System Info
transformers version: 5.4.0
- Platform: Linux-5.15.0-56-generic-x86_64-with-glibc2.35
- Python version: 3.13.5
- Huggingface_hub version: 1.8.0
- Safetensors version: 0.7.0
- Accelerate version: 1.13.0
- Accelerate config: not found
- DeepSpeed version: not installed
- PyTorch version (accelerator?): 2.8.0+cu128 (CUDA)

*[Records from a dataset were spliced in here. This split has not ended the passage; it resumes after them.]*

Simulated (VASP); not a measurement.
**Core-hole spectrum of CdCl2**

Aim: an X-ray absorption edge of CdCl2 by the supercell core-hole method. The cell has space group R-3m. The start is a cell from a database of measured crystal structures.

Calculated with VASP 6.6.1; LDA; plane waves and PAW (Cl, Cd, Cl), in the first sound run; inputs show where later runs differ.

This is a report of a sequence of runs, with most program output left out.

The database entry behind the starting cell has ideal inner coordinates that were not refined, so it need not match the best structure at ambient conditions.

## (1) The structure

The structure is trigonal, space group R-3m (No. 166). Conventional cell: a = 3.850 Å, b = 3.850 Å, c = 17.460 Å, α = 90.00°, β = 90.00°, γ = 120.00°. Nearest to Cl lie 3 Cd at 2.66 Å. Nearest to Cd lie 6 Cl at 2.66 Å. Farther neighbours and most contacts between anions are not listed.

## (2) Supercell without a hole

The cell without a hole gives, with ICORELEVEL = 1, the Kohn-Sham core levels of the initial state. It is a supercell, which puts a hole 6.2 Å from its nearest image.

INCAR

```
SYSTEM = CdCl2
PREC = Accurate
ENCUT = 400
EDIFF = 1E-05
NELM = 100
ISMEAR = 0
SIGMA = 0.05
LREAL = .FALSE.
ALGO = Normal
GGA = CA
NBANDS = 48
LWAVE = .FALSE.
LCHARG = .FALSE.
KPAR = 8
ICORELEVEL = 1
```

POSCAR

- Using distributed or parallel set-up in script?:
- Using GPU in script?:
- GPU type: NVIDIA A100-PCIE-40GB
Who can help?
@ArthurZucker @itazap
Information
Tasks
Reproduction
import transformers
print(f"transformers version: {transformers.__version__}")
print("Loading Mistral tokenizer with fix_mistral_regex=True ...")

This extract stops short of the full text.